04.30.2009 11:58 AM
Originally featured on BroadcastEngineering.com
Innovation to lead industry out of adversity
While broadcasters are experiencing their share of adversity, together they are taking control of the industry’s future and innovating in ways that will help them to continue growing their audience and remain relevant, NAB president and CEO David Rehr told his audience April 20 during his “State of the Industry” opening keynote at the NAB Show.
While acknowledging the recession and its impact on broadcasters, Rehr challenged broadcasters to continue to dare doing “mighty things, forging ahead and spurring innovation,” leading to a future in which broadcasters ultimately triumph.
Mobile DTV is one area where innovation will likely lead to a prosperous future, Rehr said. Reminding those gathered that the NAB provided seed money to support the Open Mobile Video Coalition, Rehr said the industry can expect 130 million phones and 25 million media players to be able to receive mobile DTV by 2012. This new mobile DTV audience could account for more than $2 billion in incremental revenue for TV broadcasters after 2012.
Through its multimillion-dollar FASTROAD technology advocacy program, the NAB is helping to make that a reality, he said. For example, FASTROAD is working with computer manufacturers and subsystem suppliers on ways to build DTV receive capabilities into laptop computers, “so receiving digital television will be easier than connecting to WiFi,” Rehr said. Each year, nearly 40 million laptops are built, he added.
The Web is another area where broadcasters can work together to accelerate technology and develop new business opportunities, he said. Broadcasters are uniquely positioned in their communities to cut through the clutter on the Internet and drive consumers online and “provide them with greater access to our advertising partners, further monetizing our platforms and theirs,” he said.
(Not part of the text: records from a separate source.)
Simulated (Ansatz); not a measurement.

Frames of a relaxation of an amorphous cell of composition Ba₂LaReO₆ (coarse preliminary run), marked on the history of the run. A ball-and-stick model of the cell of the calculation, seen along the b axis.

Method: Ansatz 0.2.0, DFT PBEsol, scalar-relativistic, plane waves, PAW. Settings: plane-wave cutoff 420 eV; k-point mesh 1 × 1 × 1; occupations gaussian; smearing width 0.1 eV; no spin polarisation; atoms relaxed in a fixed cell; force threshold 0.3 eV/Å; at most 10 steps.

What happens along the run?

Rehr pointed to the success of the DTV transition as an example of what can be accomplished when broadcasters work together and take the lead. “More than 600 stations across America have already encountered a smooth and successful transition (to DTV transmission), proving that the tireless efforts of TV broadcasters to prepare their viewers paid off and reminding all of us of the continued power of broadcast television,” he said.